After considerable back and forth of the kind that is hardly unusual in these situations, the parties reached an impasse, and the House began contempt proceedings. At that point, President Obama asserted executive privilege for all withheld documents, although it seems clear that the president saw few if any of them, and there is no reason to believe that others at the White House were involved with the matter, at least until the Committee issued its subpoenas. If that invocation was intended to cause the House the back off, it appears to have had the opposite effect, leading almost immediately to a contempt vote and now to this lawsuit.
The department will almost certainly do what it does, almost reflexively, in all these cases, round up all the usual defenses that are designed to prevent the court from reaching the merits of the privilege claim. As in the prior Judiciary Committee case, they should fail. At that point the next issue will be whether the claim of an across-the-board privilege for all documents created after February 4 can be sustained without any additional showing of some potential harm to the executive branch. Insofar as the claim has been flushed out, it appears to be that the department is entitled to conduct its investigations into mistakes such as this entirely on its own (it has referred the matter to its own inspector general) with no role for Congress at all. It does not appear that the Department is willing to release some or all of the documents once the IG has completed his work, which might be a sensible resolution assuming that the IG issues a report in the near future. Rather, the claim appears to be much broader and not to be dependent on time or on what use Congress might want to make of the records being withheld.

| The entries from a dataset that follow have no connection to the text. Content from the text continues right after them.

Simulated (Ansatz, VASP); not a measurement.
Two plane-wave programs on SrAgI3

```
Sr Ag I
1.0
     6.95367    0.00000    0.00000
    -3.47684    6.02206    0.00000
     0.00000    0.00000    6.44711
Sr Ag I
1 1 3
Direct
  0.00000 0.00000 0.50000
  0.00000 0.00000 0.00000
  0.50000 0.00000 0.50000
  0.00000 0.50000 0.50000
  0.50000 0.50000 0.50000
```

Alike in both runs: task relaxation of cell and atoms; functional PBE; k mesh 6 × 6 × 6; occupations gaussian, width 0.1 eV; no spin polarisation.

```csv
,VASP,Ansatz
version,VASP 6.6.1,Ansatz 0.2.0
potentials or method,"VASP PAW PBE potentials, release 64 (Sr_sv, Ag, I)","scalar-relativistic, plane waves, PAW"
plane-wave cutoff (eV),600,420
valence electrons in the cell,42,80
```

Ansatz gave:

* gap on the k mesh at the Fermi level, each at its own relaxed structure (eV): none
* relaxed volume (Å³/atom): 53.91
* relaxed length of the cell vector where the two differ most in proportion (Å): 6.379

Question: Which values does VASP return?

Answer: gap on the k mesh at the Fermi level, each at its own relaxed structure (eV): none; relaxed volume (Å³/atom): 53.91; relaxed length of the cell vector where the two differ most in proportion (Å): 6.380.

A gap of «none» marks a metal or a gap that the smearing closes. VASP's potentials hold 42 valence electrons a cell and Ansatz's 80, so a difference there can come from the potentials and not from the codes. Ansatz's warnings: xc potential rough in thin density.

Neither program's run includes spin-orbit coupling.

No cases come to mind that support such a broad claim of privilege. It is not clear that executive privilege asserted by the president extends to records that neither he nor his staff saw and that were not related to White House matters, other than the subpoena response. But if some department records might be covered by that limited privilege, it is hard to believe that every such record would be withholdable on that basis.

There is another privilege that the attorney general appears to use to support his actions, the so-called deliberative process privilege that protects agencies from having to turn over records that reflect internal, generally pre-decisional, deliberations. The details of the privilege are less important than are several of its limits that appear to come into play: first, it is generally not a proper basis for refusal to produce records for Congress; second, when claims like this are made in court in litigation involving the government, courts generally balance the need for executive confidentiality against the litigant's need for the document, rather than automatically ruling in favor of the government; and third, even in cases under the Freedom of Information Act, under which need is legally irrelevant, internal documents that contain facts, in contrast to opinions and recommendations, cannot be withheld. Indeed, the courts regularly require the release of the factual portions of documents that contain advice where that advice can still be withheld. It is almost inconceivable that some of the post February 4 documents do not fall into this factual category, such as memos or emails reflecting that a meeting was held and who attended. It is hard to imagine that a court will sustain a claim of the breadth made by the president and the attorney general in this case, but it appears that it will have to decide that question unless the executive branch recognizes the weakness of the blanket claim of privilege.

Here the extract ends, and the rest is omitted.